The app affords its users an anonymous platform for peer-to-peer interactions and also provides technical support through trained psychiatrics, lawyers and officers to survivors of sexual assault and domestic violence; connecting them to numerous stakeholders who are invested in educating, supporting, and counselling victims.
Based on the need to connect women and girls going through some of the negative psychological effects inflicted on them through physical abuse, creator of the application Osasumwen Paul-Azino, noted the importance of the app in improving the mental health of women and girls going through the trauma associated with gender based violence.
“It’s a women and girls’ mobile application because we are particular about providing the proper value chain for gender based violence.
“Yes, we advocate for a change, we have ensured that women get safe space but we also need to find platforms that address mental health issues because it is a public health issue and we need to be able to address them.
“So, we thought this mobile app will give these women an anonymity where they are able to talk about their issues without fear of being criticised or judged,” she said.
Preceding the launch, a panel was set up to highlight some of the limiting factors peculiar to and facing the female folks in the society today, and some of ways in which women can get their voices to be heard.
Simi Olusola, Adenrera Olayinka Adeyemi, Mbanefo Perpetua and Gbonjubola Babalola comprised the panel.

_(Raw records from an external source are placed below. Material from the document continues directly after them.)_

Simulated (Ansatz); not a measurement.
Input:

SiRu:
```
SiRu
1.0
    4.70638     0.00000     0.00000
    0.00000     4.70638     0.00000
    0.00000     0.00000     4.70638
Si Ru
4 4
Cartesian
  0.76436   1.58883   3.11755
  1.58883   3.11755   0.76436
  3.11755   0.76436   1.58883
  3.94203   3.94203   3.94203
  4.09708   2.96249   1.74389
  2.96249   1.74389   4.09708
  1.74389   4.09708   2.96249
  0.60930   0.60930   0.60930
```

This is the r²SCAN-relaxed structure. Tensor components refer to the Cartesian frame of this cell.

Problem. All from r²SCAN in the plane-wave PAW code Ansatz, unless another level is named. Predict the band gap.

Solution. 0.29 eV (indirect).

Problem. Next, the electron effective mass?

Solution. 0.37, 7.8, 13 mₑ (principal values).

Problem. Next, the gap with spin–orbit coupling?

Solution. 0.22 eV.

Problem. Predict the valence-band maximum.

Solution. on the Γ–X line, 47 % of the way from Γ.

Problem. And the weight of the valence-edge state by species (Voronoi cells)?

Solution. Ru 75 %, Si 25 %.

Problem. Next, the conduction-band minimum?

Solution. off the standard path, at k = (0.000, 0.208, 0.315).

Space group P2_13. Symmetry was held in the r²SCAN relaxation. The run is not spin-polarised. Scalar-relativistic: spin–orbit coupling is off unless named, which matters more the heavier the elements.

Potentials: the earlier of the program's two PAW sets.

In the near future, Paul-Azino hopes to expand the scope of the app to accommodate the male counterparts by way of extending some of its services to men and boys who have also experienced sexual assaults and domestic violence. She believes that such experiences can be replicated in relationships of men scarred by the experience.
“The idea is to bring everybody together in the collaboration. Boys also get raped. One of the things that we leave out is that when gender based violence happen, particularly between intimate partners or domestic violence, children are usually part of the story.
It is almost like secondary trauma because whether male or female, you see the trauma and then you replicate it in your life, or in your relationship.
“There are stakeholders who attend to the men and the boys in the spectrum, and we hope that as we start –this is a first step for us– we are able to integrate men and boys,” she declared.